Istihsan is not independent of Shariah, it is integral part of Shariah. Istihsan is an important branch of Ijtihad, and has played a prominent role in adaptation of Islamic law to the changing needs of society. Istihsan has been validated by Hanafi, Maliki and Hanbali jurists. Imam Shafi, Shii and Zahiri Ulama have rejected it as a method of deduction. However, in effect Majority have accepted Istihsan.

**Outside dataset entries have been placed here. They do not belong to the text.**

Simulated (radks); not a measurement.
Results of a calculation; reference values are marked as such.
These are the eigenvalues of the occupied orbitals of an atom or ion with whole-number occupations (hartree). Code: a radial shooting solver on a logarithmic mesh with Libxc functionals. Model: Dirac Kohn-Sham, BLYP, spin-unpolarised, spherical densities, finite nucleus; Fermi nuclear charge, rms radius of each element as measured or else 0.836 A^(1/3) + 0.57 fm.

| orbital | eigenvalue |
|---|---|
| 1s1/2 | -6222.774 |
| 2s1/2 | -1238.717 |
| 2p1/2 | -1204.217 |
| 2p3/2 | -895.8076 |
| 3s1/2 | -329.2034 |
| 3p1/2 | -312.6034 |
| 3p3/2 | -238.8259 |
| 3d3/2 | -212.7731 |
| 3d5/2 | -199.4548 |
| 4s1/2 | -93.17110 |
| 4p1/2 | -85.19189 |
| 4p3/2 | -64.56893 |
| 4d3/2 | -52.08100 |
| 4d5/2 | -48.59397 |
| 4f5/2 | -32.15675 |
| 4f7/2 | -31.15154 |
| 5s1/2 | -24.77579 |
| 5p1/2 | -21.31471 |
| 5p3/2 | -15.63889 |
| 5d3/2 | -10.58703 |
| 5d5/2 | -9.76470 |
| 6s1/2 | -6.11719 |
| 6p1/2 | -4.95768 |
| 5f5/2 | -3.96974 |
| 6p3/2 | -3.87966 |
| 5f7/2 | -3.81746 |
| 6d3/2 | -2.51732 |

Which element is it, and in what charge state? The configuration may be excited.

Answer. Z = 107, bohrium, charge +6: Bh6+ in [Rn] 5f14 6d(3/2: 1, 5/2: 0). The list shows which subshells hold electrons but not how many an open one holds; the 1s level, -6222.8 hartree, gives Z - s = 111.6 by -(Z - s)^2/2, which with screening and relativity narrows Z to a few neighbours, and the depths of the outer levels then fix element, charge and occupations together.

It has been mentioned that decision of Umar Bin Khattab to suspend “hadd” penalty (penalty prescribed by the Quran and Sunnah) of amputation of hand during famine is an example of Istihsan. Here positive law of Islam was suspended as an exceptional measure in an exceptional situation (for other examples see text book). A major jurist Al-Sarakhsi considers Istihsan as a method of seeking facility and ease in legal injunctions and is in accord with the Quran (2:183). Kamali says that companions (Sahabi) and successors (Tabiun) were not merely literalist. On the contrary, their rulings were often based on their understanding of the spirit and purpose of Shariah. Kamali gives a new example. Oral testimony was the standard form of evidence in Islamic law. However, now in some cases photography, sound recording and laboratory analysis have become more reliable means of proof. Here is a case of Istihsan by which method we can prefer these means of proofs over oral testimony in many cases.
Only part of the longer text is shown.